Against the Breast or Strapped to the Thigh

By Carina Hardy

Jewelry as everything but pretty

I grew up in a home where jewelry wasn’t just business — it was language. My parents ran a successful designer jewelry brand, and our world was full of creativity, craftsmanship, and beauty.

Naturally, my mother gave me jewelry. Gold and silver pieces — delicate, beautiful, and heavy with intention. She’d tell me to keep them close to my heart forever. And I’d ask, wide-eyed and naive, “But why would I ever take them off?” I didn’t get it then — not really.

Because to me, they were just beautiful things. I didn’t yet understand what she was actually giving me: not just adornment, but security. History.
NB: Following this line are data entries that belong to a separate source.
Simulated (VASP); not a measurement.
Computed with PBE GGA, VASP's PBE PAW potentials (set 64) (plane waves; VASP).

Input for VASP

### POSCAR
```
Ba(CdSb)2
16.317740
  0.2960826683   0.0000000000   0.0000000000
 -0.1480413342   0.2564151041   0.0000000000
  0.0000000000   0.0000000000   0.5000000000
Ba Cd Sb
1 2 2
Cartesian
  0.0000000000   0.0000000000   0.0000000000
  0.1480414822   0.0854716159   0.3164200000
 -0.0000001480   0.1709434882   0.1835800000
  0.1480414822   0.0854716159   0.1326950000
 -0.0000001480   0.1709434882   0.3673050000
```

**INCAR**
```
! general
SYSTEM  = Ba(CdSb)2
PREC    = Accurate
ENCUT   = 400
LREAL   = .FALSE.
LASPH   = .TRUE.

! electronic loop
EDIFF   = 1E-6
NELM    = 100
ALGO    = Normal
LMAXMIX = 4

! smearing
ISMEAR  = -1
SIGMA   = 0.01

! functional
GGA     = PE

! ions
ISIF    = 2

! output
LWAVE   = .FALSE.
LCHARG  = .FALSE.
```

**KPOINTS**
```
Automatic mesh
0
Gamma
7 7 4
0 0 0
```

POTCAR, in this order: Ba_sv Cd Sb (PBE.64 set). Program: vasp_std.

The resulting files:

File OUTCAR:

Over time, I’ve learned what jewelry means — what it has always meant when passed from mother to daughter.

Now, with my own brand — CARINA HARDY — I carry what I’ve learned into the artisan jewelry I make. 


The Original Exit Strategy

Historically, women had almost nothing to call their own. Land, homes, wages — signed over to fathers, husbands, brothers. Bank accounts didn’t exist, and if they did, women were prohibited from having one. 

So we got smart. We wore our worth.

In 1750s India, mothers married off their daughters with gold — not for the ceremony, but as a survival tool. When everything else failed, it was the weight of what clinked on their wrists that kept them alive.

In the Ottoman Empire, women stitched coins into their clothing, hiding their worth from a world that wanted to take it.

During WWII, jewelry wasn’t just for decoration; it became a lifeline, buying fake papers, smuggling women across borders, and securing second chances.

Why did no one see jewelry — gleaming and sharp — as a weapon, a means of escape? Perhaps because women were never seen as clever enough. Jewelry was dismissed as too ‘feminine,’ too trivial to matter. But to women, it was power — the only thing they could hold onto. No matter how meagre, they could walk away with it.

We Get It From Our Mamas!

I’d be lying if I said this history didn’t influence the work we do at CARINA HARDY. It does, profoundly.

The women who came before us weren’t quiet, and they weren’t small. Their strength, their style, their bold refusal to be anything less than whole — that’s stitched into every piece we make. Our jewelry isn’t just beautiful; it’s deliberate. Built to be worn now, and passed on later — with purpose.

Our pieces are designed and handcrafted in Bali, where patience is part of the process. We live a practice rooted in care and a love for fine jewelry craftsmanship. 

In Balinese culture, women are quietly powerful, central to ceremony, community, and everyday life. That reverence lives in our work — crafted by hand with spirit.

We may have good taste, but we’re not dictators of style. Jewelry shouldn’t command — it should collaborate. The best pieces shift with you, shape to you, become yours. That’s where the magic is.

Our 18K Woman of Willendorf pendant is made to be played with — take her for a spin any time you like. Double-wrap the chain if you want her sitting higher. Flip it around. Layer it. Live in it. Love in it. Pass it on when you’re ready.

This is what sustainable fine jewelry looks like — made with intention, worn with pride, passed on with love.

Every Mother Was Once a Girl, and Still Is

This Mother’s Day, we’re toasting the women who did far more than raise us— they armed us. They knew exactly what they were doing when they passed down jewelry — or slipped us sharp truths between sips of tea in sun-drenched kitchens, while the men cracked jokes in the next room.

You will forever be able to feel them in the weight of what they give you. In the warmth of the gold. In the decisive snap of a clasp. And if you listen closely — you can still hear the girl they used to be. The one who never really left.

That spirit runs through every CARINA HARDY design. Jewelry with history. With heart. And with skin in the game. Made not just by a fine jewelry designer, but by those who remember what it means to be given something that matters.